Dr. Brent Cejda retires from EDAD
20 May 2022 By Dijon DeLaPorte
1. When did you come to UNL and what did you teach/specialize in?
We moved to Lincoln in the summer of 2005. Initially I taught broad courses related to higher education administration such as Issues in Higher Education Administration. Then I was asked to switch to classes developed for the community college leadership certificate such as Teaching and Learning in the Community College. After I served as chair, I taught courses for our master’s degree programs—mainly Higher Education in America. I guess you would say that I was a generalist rather than a specialist.
2. What research did you do while at UNL?
My research focused on community colleges. My research projects focused on Latinx students in the community college, and I also wrote on leadership, distance education and student involvement in research at community colleges. In terms of service, I was the executive director of the National Council of Instructional Administrators, served on the editorial board of two journals, was a board member and then president of the Council for the Study of Community Colleges, and I served on several University and CEHS committees.
3. What will you miss about EDAD, UNL, or Nebraska in general?
Senior-level administrators are important, but what made things work for me at UNL were the people that really made the department, the college, and the university work. Cindy, Diane, Tareq, Brian, Stephen, Matt, Tammie, Nell, Ben, Phyllis, Jenny, Terri, Kelsey, Eva, Becky … the names go on and on, and I’ve probably worn out my welcome with some, but I will miss these very important individuals. I was also fortunate enough to find department chairs, many who are no longer department chairs, who were willing to help me, both as chair of EDAD and as a faculty member—a shout out to RJ who I will miss. Our department supported me as a faculty member and as the chair and I will miss former and current colleagues and that also includes faculty in other CEHS departments and across the university. I will also miss the enthusiasm, commitment and when they graduate, the joy amongst our students.

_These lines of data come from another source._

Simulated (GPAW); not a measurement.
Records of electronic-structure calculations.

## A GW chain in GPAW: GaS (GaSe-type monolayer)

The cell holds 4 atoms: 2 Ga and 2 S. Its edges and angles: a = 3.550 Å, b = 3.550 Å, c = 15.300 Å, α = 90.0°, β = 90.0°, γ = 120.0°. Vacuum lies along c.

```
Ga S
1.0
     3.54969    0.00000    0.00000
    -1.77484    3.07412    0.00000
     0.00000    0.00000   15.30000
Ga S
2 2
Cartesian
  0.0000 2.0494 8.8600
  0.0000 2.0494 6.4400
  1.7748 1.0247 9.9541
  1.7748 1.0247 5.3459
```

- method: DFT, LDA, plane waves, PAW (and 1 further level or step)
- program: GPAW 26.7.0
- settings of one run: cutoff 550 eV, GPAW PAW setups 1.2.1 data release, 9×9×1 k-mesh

4. What are your plans for retirement?
I need to relax and recharge a bit. That means reading anything other than dissertation chapters, having the time to watch a movie rather than a 30-minute tv show, and sitting on one of the benches just enjoying the day when I take Odin to the dog park. I enjoy cooking and have signed up for some classes. We have begun planning a trip to Europe for the summer of 2023 and have clearly explained to our children that they are welcome to come along but will need to pay their share of the expenses. Do some volunteer work.
5. Do you have a memory or lesson from your time here that you would like to share?
Get it in writing, signed and dated and then make multiple copies.